Tool and die making is one of those professions that prompts a layperson to ask, open-mouthed, “does that job still exist?” In 2016, nearly 75% of tool and die makers were over age 45, according to study from by Center for Automotive Research. Only 2% were younger than 35. Two of five are either already eligible to retire, or will be in the next 5 to 7 years.
Although the job numbers are dwindling, tool and die making is still a necessary skill in the U.S., where automakers and aerospace companies need precision machinists and moldmakers to do the fine work onsite or near their operations.
With high schools no longer offering specialized vocational training and apprenticeship programs a shadow of what they were 30 or 40 years ago, the National Tooling and Machining Association, which represents precision custom manufacturers, has ramped up its training in recent years. A newish online curriculum called NTMA-U offers coursework in metallurgy, moldmaking, dimensional metrology, advanced diemaking.
It also founded and supports* the National Institute of Metalworking Skills (NIMS), a credentialing program for precision machinists who have completed specialized training through their school or company. NIMS offers “train the trainer” workshops as well.
Dean Bartles, the new president of NTMA, says he is looking for ways to improve the curriculum and plans on spending the next six months visiting some of the organization’s 1,300 member companies, the bulk of them small and medium-sized operations, to find out what their needs and concerns are. Along with advocacy, NTMA can offer resources to help them the smaller players navigate and afford emerging technologies for their operations, he says.
Bartles, who has held a variety of association roles in the past decade, shepherded the development and construction of the John Olson Advanced Manufacturing Center at the University of New Hampshire, which opened in June 2018. The center was designed to combine classroom engineering work with hands-on manufacturing training and visualization.
But he spent of the bulk of his career—35 years—in aerospace manufacturing. For 13 years, he was vice president and general Manager of the Ordnance and Tactical Systems Division at General Dynamics, overseeing three plants, including one in Joplin, Pennsylvania, that produced large-caliber ammunition. The Joplin plant manufactured lightweight tactical vehicles for artillery systems. “Special Forces had a requirement for a small vehicle designed to go up narrow mountain paths in Afghanistan,” he says. “We won the contract. That was my swan song.”
Early in his career, he worked in specialized machining operations for several companies, including General Defense Corp., Olin Ordnance, and Fairchild Republic Company, at plants in Turkey and Egypt as well as in the United States.

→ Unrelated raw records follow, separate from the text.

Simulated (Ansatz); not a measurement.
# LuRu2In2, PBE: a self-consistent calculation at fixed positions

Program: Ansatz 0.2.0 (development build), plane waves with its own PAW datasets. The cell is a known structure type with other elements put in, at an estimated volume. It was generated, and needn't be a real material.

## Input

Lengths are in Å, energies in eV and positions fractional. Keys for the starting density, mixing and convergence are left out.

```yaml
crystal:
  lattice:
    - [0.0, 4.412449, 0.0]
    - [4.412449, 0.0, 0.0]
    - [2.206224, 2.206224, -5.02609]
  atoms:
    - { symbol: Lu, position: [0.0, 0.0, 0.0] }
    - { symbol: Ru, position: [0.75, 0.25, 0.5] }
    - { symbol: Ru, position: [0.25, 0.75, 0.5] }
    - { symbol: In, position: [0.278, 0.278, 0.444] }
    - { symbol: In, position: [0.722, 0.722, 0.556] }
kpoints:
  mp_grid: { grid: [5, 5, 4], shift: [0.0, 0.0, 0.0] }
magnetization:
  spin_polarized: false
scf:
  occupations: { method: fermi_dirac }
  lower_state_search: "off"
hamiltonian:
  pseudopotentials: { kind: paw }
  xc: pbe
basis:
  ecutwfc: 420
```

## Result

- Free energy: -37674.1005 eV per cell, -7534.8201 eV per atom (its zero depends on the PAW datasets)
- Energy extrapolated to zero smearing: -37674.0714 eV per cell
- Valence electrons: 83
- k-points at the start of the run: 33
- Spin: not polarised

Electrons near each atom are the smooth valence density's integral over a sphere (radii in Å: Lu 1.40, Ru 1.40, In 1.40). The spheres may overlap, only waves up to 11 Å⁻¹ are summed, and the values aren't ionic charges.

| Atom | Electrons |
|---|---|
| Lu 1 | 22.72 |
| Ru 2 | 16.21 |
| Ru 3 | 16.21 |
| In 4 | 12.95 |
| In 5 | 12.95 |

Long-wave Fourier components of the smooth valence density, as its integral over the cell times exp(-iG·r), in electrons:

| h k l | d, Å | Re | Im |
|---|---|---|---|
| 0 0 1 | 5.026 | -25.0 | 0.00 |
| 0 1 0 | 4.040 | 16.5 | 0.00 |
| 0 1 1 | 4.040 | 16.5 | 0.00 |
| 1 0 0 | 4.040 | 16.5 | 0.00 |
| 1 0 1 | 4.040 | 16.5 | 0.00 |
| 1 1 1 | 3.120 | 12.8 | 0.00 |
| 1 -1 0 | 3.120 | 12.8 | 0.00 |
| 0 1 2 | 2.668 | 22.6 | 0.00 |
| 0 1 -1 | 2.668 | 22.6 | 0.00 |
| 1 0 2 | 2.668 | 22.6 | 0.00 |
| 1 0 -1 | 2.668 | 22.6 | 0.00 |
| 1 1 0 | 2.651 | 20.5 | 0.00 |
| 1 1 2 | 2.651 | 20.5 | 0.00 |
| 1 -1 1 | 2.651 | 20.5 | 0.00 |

Another priority for Bartles is working with industry to further develop MT Connect, an open-source protocol for the industry allows exchange of data between any machine tool, so machines with different software can share data. Bartles is on the board of the non-profit MTConnect Institute, which is developing the free, open standard.
*The article originally incorrectly stated that NTMA runs NIMS. It has been corrected to accurately reflect NTMA's role.